Hubby and his brother had a Geek Sale, um, I mean, a Collectibles Sale last week. This is basically a high-end yard sale in which if someone offered them a quarter for an action figure, the neighborhood would have heard a deafening, “Hells to the NO!” After 30 years of collecting what I lovingly refer to as clutter, they finally decided to go through all of their Star Wars, action figures, baseball cards, comic books and other crap-that-takes-up-precious-space-in-my-basement. Praise the Nerd Gods.
In preparation for this highly organized sale of childhood memories, Hubby asked me to go to the bank and get 100 singles so that he had enough money to make change. After the sale (which was quite successful, but we still had a lot of that change left), we had 91 singles. I had 3 choices: hit the local strip joint, go to the bank and trade them in for bigger bills, or just use them.
Guess what I chose? After long deliberation, I decided to not spend the evening shoving bills in some guy’s G-string. I also was too lazy to go back to the bank. So, there I was left with 91 singles.
In the past 2 weeks, I have been given a curious and suspicious eye by several people in Target and Shop Rite after paying for a few $20 orders in all singles. During one checkout, when I pulled out a $5 bill in those singles, I announced, “Well, look at that! Someone tipped BIG!” The lady behind me in Target didn’t find that as funny as I did.

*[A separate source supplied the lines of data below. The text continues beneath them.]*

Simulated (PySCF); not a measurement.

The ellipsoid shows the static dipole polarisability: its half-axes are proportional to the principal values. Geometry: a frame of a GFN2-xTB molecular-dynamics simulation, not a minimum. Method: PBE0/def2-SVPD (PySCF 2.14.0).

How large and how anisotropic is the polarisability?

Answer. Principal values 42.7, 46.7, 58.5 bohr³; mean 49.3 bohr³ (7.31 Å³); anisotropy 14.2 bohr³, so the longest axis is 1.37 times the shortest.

And then there was the guy at the gas station. He was ready to ask me on a date when I paid him in all singles. I pressed the pedal to the metal faster than Danica Patrick before gas guy tried to pump more than my gas.
Alas, my faux stripper days have come to an end. With only about 6 singles left, it really wouldn’t have the same impact. Instead of being known as the stripper mom in town, I’d just be the stripper mom who makes no money, and that is not a reputation I want.